In the early 1990s, Robert Rufino walked into the Gucci boutique on Fifth Avenue and ordered a pair of made-to-measure shoes—single monk straps in burnished leather, based on a design from the company’s archives. “Since then, I’ve probably had at least six pair in black and six in brown, and that’s what I wear—they’re part of who I am,” says the renowned editor and stylist, sitting on an armless velvet sofa in the living room of his Sutton Place apartment. “And I guess my home kind of echoes that.”

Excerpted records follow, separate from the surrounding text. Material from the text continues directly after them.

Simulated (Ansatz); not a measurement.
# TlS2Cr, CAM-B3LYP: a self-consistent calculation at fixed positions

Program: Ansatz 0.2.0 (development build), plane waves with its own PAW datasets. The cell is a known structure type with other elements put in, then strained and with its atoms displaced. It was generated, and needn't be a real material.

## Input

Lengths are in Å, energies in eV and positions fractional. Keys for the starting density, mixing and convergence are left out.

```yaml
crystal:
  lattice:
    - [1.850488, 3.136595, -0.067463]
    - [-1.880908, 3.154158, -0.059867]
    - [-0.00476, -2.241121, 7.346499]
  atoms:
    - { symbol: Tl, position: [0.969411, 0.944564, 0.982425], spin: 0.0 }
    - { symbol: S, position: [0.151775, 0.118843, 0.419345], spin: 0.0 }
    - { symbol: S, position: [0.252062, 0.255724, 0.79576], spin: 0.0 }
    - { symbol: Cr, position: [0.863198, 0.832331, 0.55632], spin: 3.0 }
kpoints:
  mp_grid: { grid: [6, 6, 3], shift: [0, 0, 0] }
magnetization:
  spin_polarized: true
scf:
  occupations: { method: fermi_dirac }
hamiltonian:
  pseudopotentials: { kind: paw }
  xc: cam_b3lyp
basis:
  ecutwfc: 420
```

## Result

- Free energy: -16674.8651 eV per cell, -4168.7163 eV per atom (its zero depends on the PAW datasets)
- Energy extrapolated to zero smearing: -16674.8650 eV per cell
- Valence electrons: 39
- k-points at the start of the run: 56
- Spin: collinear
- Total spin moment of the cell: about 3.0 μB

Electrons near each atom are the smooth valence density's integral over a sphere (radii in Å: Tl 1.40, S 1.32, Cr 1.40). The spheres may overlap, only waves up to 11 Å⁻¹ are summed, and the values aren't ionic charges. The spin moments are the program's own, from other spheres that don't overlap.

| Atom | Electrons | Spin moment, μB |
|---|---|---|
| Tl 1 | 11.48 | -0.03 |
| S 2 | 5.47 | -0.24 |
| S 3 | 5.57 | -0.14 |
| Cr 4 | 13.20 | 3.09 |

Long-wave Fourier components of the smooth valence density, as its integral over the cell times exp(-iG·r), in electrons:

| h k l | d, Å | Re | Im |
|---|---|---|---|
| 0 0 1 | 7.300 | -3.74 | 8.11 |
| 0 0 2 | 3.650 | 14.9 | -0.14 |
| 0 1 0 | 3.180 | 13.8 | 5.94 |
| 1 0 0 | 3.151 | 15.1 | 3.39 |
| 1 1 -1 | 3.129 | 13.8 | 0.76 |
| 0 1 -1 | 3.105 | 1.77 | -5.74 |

Looking around the room, the comparison seems less far-fetched than one might imagine. Nearly every item—save for that sofa, a relative newcomer—has been a decades-long companion, each one tied to a moment in his storied career. There are the chairs he bought at Lord & Taylor in his early twenties, when he had just gotten his first job as a window dresser at Henri Bendel. There’s the pair of marble-topped desks that once displayed jewelry in the Schlumberger boutique at Tiffany & Co. on Fifth Avenue, where he was vice-president of worldwide creative services for 13 years. There’s the large-scale photograph—a negative image of ice, printed on metal—given to him by William Abranowicz, one of the interiors photographers with whom he frequently collaborated while on staff at magazines like Architectural Digest, Elle Decor, and House Beautiful, and now as a contributing editor to FREDERIC . “Every object in this apartment means something to me, and has value,” he muses.
Rufino purchased the French antique steel daybed for his first apartment at 82nd Street and Riverside Drive. "It was the third one I bought—the first two wouldn't fit through the door, so I had to return them. But this one comes apart," he explains. Its function has changed throughout the years, he adds, but "sometimes I'll still spend a Sunday there reading or taking a nap. It's always been a part of my life."
Stephen Kent JohnsonThat surety of self-knowledge is even more remarkable given the trend-driven realm in which Rufino works. “You get to travel to incredible houses, to castles, to beautiful apartments, places that are just magical. You’re influenced by so much—you think, ‘Oh my god, this is great, I want to change this and that when I get home,’” he explains. “But then when I open the door to my own apartment, it’s my space, and I want it to feel like me. I don’t think your house should be trendy—your home is who you are.”
Rufino has lived in this particular home for going on 16 years. “I had been living in a studio on the Upper East Side, which I loved, but one day, I said, you know what? I need a bigger apartment,” he recalls. His real estate agent brought him to a prewar co-op near Sutton Place to show him an apartment. “He told me that there was another one like it coming onto the market, but it wasn’t ready yet.” Undeterred, Rufino asked to see it anyway. “Half the floors had been torn up, there was acid on the walls, but as soon as I walked in, I knew there was something about it. I felt like I’d been there before.”
Slowly, Rufino transformed the space to fit his iconoclastic vision of a gentleman’s salon, leaving no surface unconsidered. He stripped nearly all of the doors to reveal a gray-tinted wood that looks almost like patinated steel, and had the remaining few lacquered in coat after coat of deepest red. The walls of the kitchen were covered in black plaster and buffed to a high-shine finish and the entry hall swathed in wool used for men’s suiting. Even the closets are their own works of art, their shelves meticulously wrapped in Indian printed cotton, filled with a collection of objects—postcards, snapshots, bits of ribbon and feathers—arranged with a sense of artistry worthy of a Tiffany’s window display. “It’s a little bit mad,” Rufino laughs.
Mad or not, the result is undeniable: a sanctum of calm six floors above 57th Street, a shrine to the kind of beauty created by time and memory. Rufino knows this, too: “Every morning, I wake up and sit here in the quietness and think to myself, Oh, I live here. It’s a very, very nice life.”